When Hillary Clinton unveiled her plan to slow the growth of student-loan debt around the country most conservatives could be heard uttering an audible groan because we understood something that Clinton was apparently missing… the easier it becomes to get money for something in particular, the likelier it will be that prices for that good rise. It’s a basic economic principle that we’ve seen happen again and again in recent years. The housing bubble, the rising cost of healthcare and the college tuition spike…
Into this steps brilliant businessman Mark Cuban, who could hardly be considered a conservative, to explain why Hillary Clinton’s plan is likely to do the opposite of what she is hoping to accomplish. Cuban took to his Cyber Dust app last week to tell his followers why he was panning Clinton’s idea:
“[Hillary’s plan] stands a better chance of increasing the amount of money students owe than decreasing it. Just as easy money led to the real estate bubble a few years ago, the easier it is to borrow money for college the easier it is for colleges to raise tuition. Tuition keeps going up because no matter how high they raise it, students can still borrow more to pay for it.”
A recent study by the Federal Reserve Bank of New York came to the same conclusion that Cuban is alluding to in his comments.
Easy credit has been the enabler in encouraging tuition increases and ever-bigger college loans, a recent study by the Federal Reserve Bank of New York found, much the same way that easier mortgage credit caused home prices to skyrocket as borrowers took on debt they couldn’t possibly repay. For every additional $100 in government loans to students, colleges raised tuition $65, the Fed found. A 2012 study on for-profit colleges found they raised tuition to maximize student aid…

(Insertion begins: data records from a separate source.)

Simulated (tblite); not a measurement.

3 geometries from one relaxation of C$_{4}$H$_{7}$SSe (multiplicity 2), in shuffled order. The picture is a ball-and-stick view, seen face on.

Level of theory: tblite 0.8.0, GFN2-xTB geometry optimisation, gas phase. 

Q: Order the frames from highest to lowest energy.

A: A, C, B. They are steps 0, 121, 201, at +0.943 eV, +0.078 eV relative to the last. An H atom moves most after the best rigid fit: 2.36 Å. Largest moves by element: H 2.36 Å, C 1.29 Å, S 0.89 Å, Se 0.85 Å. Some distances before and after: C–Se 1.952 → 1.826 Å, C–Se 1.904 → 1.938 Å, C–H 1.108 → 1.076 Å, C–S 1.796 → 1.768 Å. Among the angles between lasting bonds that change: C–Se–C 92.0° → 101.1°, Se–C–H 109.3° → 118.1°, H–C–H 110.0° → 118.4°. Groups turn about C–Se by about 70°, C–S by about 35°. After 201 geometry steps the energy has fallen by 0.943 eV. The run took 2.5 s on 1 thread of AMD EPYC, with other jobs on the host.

The same study also found that while easier money forces prices up, it doesn’t actually increase enrollment! That means that the kids who are supposed to be benefitting most from the easy money aren’t actually taking advantage of it.
The researchers found that each additional dollar of Pell Grant or subsidized student loan money translates to a tuition jump of 55 or 65 cents, respectively. Of course, the higher tuition also applies to students who don’t receive federal aid, making college less affordable across the board.
The report also found that subsidized federal loans do not appear to increase enrollment.
Even worse, the colleges that are most affected by the increases in funding from federal loans increase their tuition disproportionately in comparison to other schools!
We find that institutions more exposed to changes in the subsidized federal loan program increased their tuition disproportionately around these policy changes, with a sizable pass-through effect on tuition of about 65 percent. We also find that Pell Grant aid and the unsubsidized federal loan program have pass-through effects on tuition, although these are economically and statistically not as strong.
Needless to say, the evidence is clear. The liberal “solution” to rising education costs would actually make the problem dramatically worse. The only way to fix the rising cost of going to college is by making the loan process more difficult. Yes, I know that this means we are opening ourselves up to attack from liberals about how we must “hate” the poor… but the fact is that easy money doesn’t mean more kids going to school, it just means more kids ending up in debt.
Any way you slice it Hillary Clinton and Bernie Sanders’ plans for “fixing” rising tuition costs is a loser.